In Argentina in 2001, piqueteros and demonstrations toppled government after government, but the main focus was on state buildings as symbols of power. While many companies were taken over as worker cooperatives, the occupations were determined as much by the condition of the companies themselves – bankruptcy and capital flight – as by their social significance. Capitalist market relations remained, with the meat industry continuing to export while infant starvation and malnutrition re-emerged in South America’s most developed nation.
Without a political strategy to abolish the capitalist social order, the new economy is hamstrung. The post-1844 cooperative movement includes long-lasting and widespread manifestations of working class autonomy through economic self-determination. The Rochdale Pioneers are worth revisiting for at least two reasons.
Firstly, their Objects show that they saw no problem with combining local economic improvement and social revolution in one short ‘to do’ list. They didn’t create a hierarchy between vision, mission, objectives and tasks, in the manner of a smart business plan.
Secondly, while it’s true that technical innovations helped replicate the Rochdale model quickly, the significance of the experiment was its connection to the broader movement for working class emancipation. The development of the cooperative movement can be interpreted through its subsequent political trajectory.
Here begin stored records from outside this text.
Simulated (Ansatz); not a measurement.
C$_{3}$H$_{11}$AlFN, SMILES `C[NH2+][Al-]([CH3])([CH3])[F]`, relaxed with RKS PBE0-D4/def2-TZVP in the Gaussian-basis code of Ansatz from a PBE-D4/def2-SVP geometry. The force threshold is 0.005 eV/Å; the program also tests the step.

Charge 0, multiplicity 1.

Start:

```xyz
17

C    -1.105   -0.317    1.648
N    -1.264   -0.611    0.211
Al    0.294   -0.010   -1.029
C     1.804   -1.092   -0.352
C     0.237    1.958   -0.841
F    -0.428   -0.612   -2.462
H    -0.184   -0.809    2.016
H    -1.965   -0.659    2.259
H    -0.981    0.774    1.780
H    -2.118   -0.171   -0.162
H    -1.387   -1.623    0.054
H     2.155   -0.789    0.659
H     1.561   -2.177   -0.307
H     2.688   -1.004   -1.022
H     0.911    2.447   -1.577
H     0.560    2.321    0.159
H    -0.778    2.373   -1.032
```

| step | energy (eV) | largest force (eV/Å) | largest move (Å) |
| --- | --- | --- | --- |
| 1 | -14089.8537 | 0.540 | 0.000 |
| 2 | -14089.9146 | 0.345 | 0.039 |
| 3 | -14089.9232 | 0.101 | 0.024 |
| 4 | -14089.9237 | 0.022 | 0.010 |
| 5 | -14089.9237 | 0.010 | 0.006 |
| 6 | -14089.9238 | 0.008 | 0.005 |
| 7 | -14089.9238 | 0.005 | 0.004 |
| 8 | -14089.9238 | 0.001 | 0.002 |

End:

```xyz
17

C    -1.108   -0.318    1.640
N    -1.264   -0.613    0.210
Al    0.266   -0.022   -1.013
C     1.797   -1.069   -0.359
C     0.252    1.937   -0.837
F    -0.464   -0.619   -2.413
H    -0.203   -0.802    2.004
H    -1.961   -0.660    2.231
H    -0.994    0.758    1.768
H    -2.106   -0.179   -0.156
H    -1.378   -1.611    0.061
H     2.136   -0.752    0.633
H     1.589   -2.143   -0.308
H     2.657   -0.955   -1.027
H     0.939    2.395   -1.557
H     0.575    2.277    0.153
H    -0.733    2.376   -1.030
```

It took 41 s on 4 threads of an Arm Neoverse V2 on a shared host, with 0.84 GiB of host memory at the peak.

The UK’s worker-controlled enterprises in the late nineteenth century, for instance, failed to seriously weaken the hegemony of private manufacturing and distribution, except in some industries in the East Midlands. This had two consequences. On one side, the working class became increasingly dominated by reformist trade unions and political organisations with no economic base and correspondingly large parliamentary ambitions. On the other, cooperative enterprises - while still technically ‘owned’ by a mass of working class members – became focused on gaining a larger share of consumer markets. This provoked a backlash from private investor-owned interests, which lobbied to curb their activity. By 1917 the movement was exhausted by wartime measures that disproportionately conscripted cooperative employees and restricted access to food supplies and fuel. In response, the movement’s leadership decided to form its own political party. Meeting with little electoral success, in 1927 that party entered into a permanent alliance with Labour, which was already confirmed in its hostility to direct worker ownership and control. The next 70 years saw the cooperative societies gradually lose their active working class base, mostly succumbing to private competition, executive capture and petty corruption.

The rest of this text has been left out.